The water at the Deepwater Horizon location was roughly 5,000 ft deep. Relevant snip from wiki on Deepwater Horizon:
In February 2010, Deepwater Horizon commenced drilling an exploratory well at the Macondo Prospect Mississippi Canyon about 41 miles (66 km) off the southeast coast of Louisiana, at a water depth of approximately 5,000 feet (1,500 m).
The hole they bored into the earth underneath that water was deeper, although I could not readily find a cite for how deep the hole was.
The 35,000 feet mentioned in various articles refers to the maximum drilling depth capability of the rig.
All the stuff that was forensically relevant was on the surface of the seabed. Either installed there before the explosion (e.g. blowout preventer), or sank there after the explosion (the rest of the rig and drill string).
In any case, it wasn’t hard to find at least the big pieces.
It is always best to have a backup. It can’t hurt (especially in the super safety-oriented airline industry). Once in a while we have a mysterious crash (such as the Malaysia Airlines MH370 disappearance) where radar tracking was insufficient to solve the mystery. In fact, afterward people demanded better black box technology, suggesting black boxes will become more important in the future!
Boeing’s lack of attention to safety resulted in substantial financial losses. I suspect they lost more than the value of the lost passengers and crew, if each life is worth $10 million.
I assume you’re referring to the crashes of the Lion Air and Ethiopian Airlines 737 MAX aircraft. Real-time telemetry would not have saved any of those passengers or prevented any of Boeing’s subsequent financial losses. The data collected from the FDR/CVR units on those planes absolutely will save future lives; however, real-time telemetry on those flights would not have saved any additional lives above and beyond that, and so would have had zero value here.
According to Wikipedia, there have been 12 aviation incidents in the past two decades in which flight recorders were either not found or not usable. Of those twelve, three were associated with the 9/11 attacks; there doesn’t seem to be much mystery about what happened on board those flights, so it seems unlikely that telemetric data from those flights would have saved additional future lives beyond the measures we’ve already taken. A fourth incident involved a stolen aircraft that was never recovered; no life-saving lessons to be learned from that flight, although I suppose telemetry might have aided in finding the stolen plane.

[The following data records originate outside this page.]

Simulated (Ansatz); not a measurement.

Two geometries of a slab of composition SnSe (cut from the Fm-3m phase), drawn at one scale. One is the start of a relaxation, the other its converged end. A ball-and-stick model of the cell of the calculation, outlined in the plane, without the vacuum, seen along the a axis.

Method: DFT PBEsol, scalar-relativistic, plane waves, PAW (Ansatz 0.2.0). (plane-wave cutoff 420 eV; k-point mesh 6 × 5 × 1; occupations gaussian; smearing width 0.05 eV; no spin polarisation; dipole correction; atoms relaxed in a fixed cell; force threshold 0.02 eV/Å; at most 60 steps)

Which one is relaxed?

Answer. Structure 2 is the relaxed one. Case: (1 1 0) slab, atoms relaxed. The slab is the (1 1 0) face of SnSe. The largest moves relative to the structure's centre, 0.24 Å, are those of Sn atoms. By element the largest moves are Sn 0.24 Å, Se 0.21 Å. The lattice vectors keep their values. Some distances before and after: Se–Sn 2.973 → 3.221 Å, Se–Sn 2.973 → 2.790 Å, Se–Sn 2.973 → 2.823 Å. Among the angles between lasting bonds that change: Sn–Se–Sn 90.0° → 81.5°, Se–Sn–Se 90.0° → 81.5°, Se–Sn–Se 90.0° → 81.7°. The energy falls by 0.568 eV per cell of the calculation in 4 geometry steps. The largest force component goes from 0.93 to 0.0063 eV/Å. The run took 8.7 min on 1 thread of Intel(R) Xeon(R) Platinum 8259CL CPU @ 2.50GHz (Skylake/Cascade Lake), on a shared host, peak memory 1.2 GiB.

That leaves just eight loss-of-life incidents in 20 years with no black-box data. It’s not known whether info from those flights would have resulted in life-saving changes to future aviation practices. To estimate that, you’d need to look at the history of plane crashes over the past few decades to see, among other things, what percentage yielded black-box data that did result in life-saving changes to regs, and what percentage had no recoverable black-box data.
I was referring to the value of a human life more than the black box. If Boeing valued a human life at $10 million they still should have only sold airplanes with at least two sensors. They lost a lot of money once the scandal broke. (Airlines that bought these, without the “optional” extra sensors, are also to blame.)
From my link, the FDR/CVR units on the planes that hit the WTC towers were never found. For the plane that hit the pentagon, the FDR/CVR units were recovered, but the CVR was damaged beyond utility.
That leaves United 93 as the only flight with usable CVR data. Most of the detailed info about events on the 9/11 planes comes from phone calls made by passengers and cabin crew, using cell phones and seatback telephones (on AA Flight 11, the first one to crash, the cabin crew were able to discreetly reach AA operations center and explain what was happening; also, one of the highjackers in the cockpit accidentally made an announcement to ATC instead of the cabin PA system).
I’m speculating at this point, but it seems highly likely that even without any data or audio from the planes, we would have figured out that all four aircraft were hijacked and deliberately crashed, and would still have mandated better cockpit security on commercial aircraft in the future. This would mean the value of the future lives saved by real-time telemetry on those planes would probably be zero.
You misunderstood my intent. The idea of up-linking real-time data to a satellite doesn’t seem to justify the cost/benefit–no where did I imply that safety should be tossed aside because it “just doesn’t happen anymore” (at least in the US).
This isn’t just some rhetorical response, BTW, I lost a brother in a Class A mishap involving a Coast Guard aircraft. I’ve also loss a co-worker who died in a GA crash. The former was caused by shitty maintenance by another service branch in the former and the latter was pilot error. So, yeah, I’m little prickly about aircraft safety.
Every dollar we spend chasing silly things in the name of “safety!!1!” is a dollar diverted from pursuing things that actually improve actual safety. There is always room for legitimate debate on where the closest snake or low-hanging fruit is.
Datalinking everything all the time pretty obviously ain’t it.
As a network engineer you don’t trust wireless connections for important data of any sort because the reliability just isn’t nearly as good. There are also privacy and security issues that have to be addressed. Satellite bandwidth is expensive and uplink speeds are relatively slow particularly with the number of planes flying around, especially when each plane is a moving target. Plus airplane accidents generally happen during bad weather and bad weather blocks most Satellite uplinks. A flight recorder is recording tons of data every second and offloading that data in real time in the middle of the pacific ocean is not practical or even particularly desirable. Real time access doesn’t save the lives of anyone on the plane, it only is useful to the people on the next plane, and like an autopsy speed isn’t really an issue.